Mark: Absolutely none whatsoever. I don't know if I would have been willing to work on it. I would have been too intimidated to work on it if I had realized how much of an impact we were going to have on the software community back in the 1987 time frame when I joined the SEI. So it has, it's definitely been an interesting ride over the last 13 years or so as we have changed the software world in many significant ways.

Carol: And we'll be back in a few moments after a few words from our sponsors with more of Mark Paulk and talking about the capability maturity model in software. Welcome back to Quality Plus! E-talk. This week I'm talking to my guest, Mark Paulk, who is a senior member of the technical staff of the Software Engineering Institute at Carnegie-Mellon University. Mark has been involved in the Capability Maturity Model for software for quite a number of years. And we've been talking about conceptually what does high maturity mean to the Software Engineering Institute. And I have a question for you, Mark. How does a company go from being chaotic kind of a Level 1 organization to a Level 2? Isn't there a huge investment in time and money, and how would a company even get started from this type (inaudible)

Mark: Well in a very real sense, you're right. It is an enormous investment, certainly in time and effort, perhaps to some degree in money. But the thing that we ask folks who were considering whether or not to do process improvement is whether or not they are satisfied with the status quo. If you like the way that things are working in your software organization today, then the likelihood of change is pretty dim. So the very first thing that we want to probe into is whether or not there is sufficient dissatisfaction with the way things currently are so that you're willing to actually change your behavior. And if you're, you know, pretty satisfied with the way that things are, nothing is going to change.

If you are dissatisfied and you think that you need some better performance, for example, there have been some studies done by the Standish Group that said that the typical software project is over a hundred percent over budget, it is significantly late, it is only going to deliver about 42 percent of the functionality originally promised. And some managers, some customers find that, what we would say problematic. That's why the term software crisis is bandied about sometimes.

Carol: Okay. Mark: So if you're, you know, dissatisfied with that status quo, then what can you do to make things better? And what we observed in looking at problem projects was that the problems typically weren't technical problems in the sense of, you know, we tried to try some leading edge technology, and it just was not successful. They were real fundamental planning and management kinds of issues. And when you look at the CMM, there's a set of six things that are the fundamental attributes of the Level 2 process capability.

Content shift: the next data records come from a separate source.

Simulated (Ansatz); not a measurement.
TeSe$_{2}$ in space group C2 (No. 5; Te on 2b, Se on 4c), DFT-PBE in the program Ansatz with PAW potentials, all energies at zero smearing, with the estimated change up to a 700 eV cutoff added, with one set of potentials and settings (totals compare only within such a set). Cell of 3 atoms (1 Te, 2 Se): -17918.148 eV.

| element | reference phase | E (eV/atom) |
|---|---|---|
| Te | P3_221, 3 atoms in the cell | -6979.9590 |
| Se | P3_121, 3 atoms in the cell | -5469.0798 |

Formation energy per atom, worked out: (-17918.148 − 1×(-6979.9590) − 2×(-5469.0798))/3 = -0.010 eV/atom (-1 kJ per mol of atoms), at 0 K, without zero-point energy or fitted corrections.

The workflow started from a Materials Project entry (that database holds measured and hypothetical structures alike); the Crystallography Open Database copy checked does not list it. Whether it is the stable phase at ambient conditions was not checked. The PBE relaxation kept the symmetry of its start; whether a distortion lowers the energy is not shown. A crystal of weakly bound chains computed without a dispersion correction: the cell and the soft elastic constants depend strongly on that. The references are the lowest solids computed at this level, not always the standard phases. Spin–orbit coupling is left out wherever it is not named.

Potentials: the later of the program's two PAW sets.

The first one is requirements management. Do you have a common understanding with your customer of what the software product is going to be? Project planning, do you have a realistic plan? Are you making realistic commitments in terms of how long it's going to take you, how much it's going to cost, what the functionality is that you're going to deliver?

Third, can you track what your progress is in actually delivering that functionality on that schedule to that cost? Four, do you have an ability to manage your subcontractors? A lot of organizations that do subcontracting will be critically dependent upon the capability that's being supplied by their subcontractor, so you have to manage that effectively. Otherwise, that risk can prevent you from being successful on your project.

Carol: Okay.

Mark: Then fifth, the idea of software quality assurance. Are you doing what you said you were going to do? So do you have the process assurance and product assurance mechanisms in place that will objectively verify that we're doing what we said we were going to do so that you don't delude yourself in essence. And last, configuration management. The idea that we know what our product is, they we're controlling changes to it in a, you know, a reasonably systematic fashion. And if I may make a side comment here, we sometimes talk about the bottom-dwelling, mud-sucking Level 1 organizations of the world, somewhat facetiously. And one of the things that I use as a sign post, if you will, of the real bottom Level 1 organizations are the ones that have lost the source code, don't know where their product is anymore. And I was amused at one of the banks that was auditing their code in preparation for Y2K, reported that they had found 97 percent of their source code. They were only missing three million source lines of code that were either going to have to be rewritten or re-engineered or somehow recaptured in order to prepare for the Y2K issue.

So, you know, these are all very fundamental basic management kinds of capability. And if you have major problems in any of those areas, there are going to be some pretty visible and pretty significant consequences in terms of being able to meet your commitments.

Carol: Now the source code that went missing, I find that quite interesting, because some of our listeners may say: Well, you know, what can happen to source codes? And was it as simple as people leaving and not essentially having it in their libraries themselves their.  What types of things can happen? Because I don't think people go into work purposely to do a bad job. I think that people go in and do the best job that they know how to do, generally. But maybe they just don't know some of these fundamental things.

Mark: Absolutely. And in fact, one of the things that we say is that people do the best work that they can in the system that they have to work within. And when I was getting out of school with a bachelor's degree and a Master's Degree in Computer Science and Mathematics, I had a degree in Computer Science, and I had never heard the phrase configuration management and that... Carol: And we will be back to hear what you thought it meant as soon as we hear a few messages from our sponsors... Welcome back. If you're just joining us, you're in for a treat. We're talking to Mark Paulk, who's a senior member of the technical staff at the Software Engineering Institute at Carnegie-Mellon University, this week. And we've been talking about high maturity processes. What does it take to make software using a standardized process? And just before we went into the break, Mark, you mentioned that when you were in university, you had never heard the phrase "configuration management." And we cut you off right before we went into break. So I'd like you to finish that thought for us.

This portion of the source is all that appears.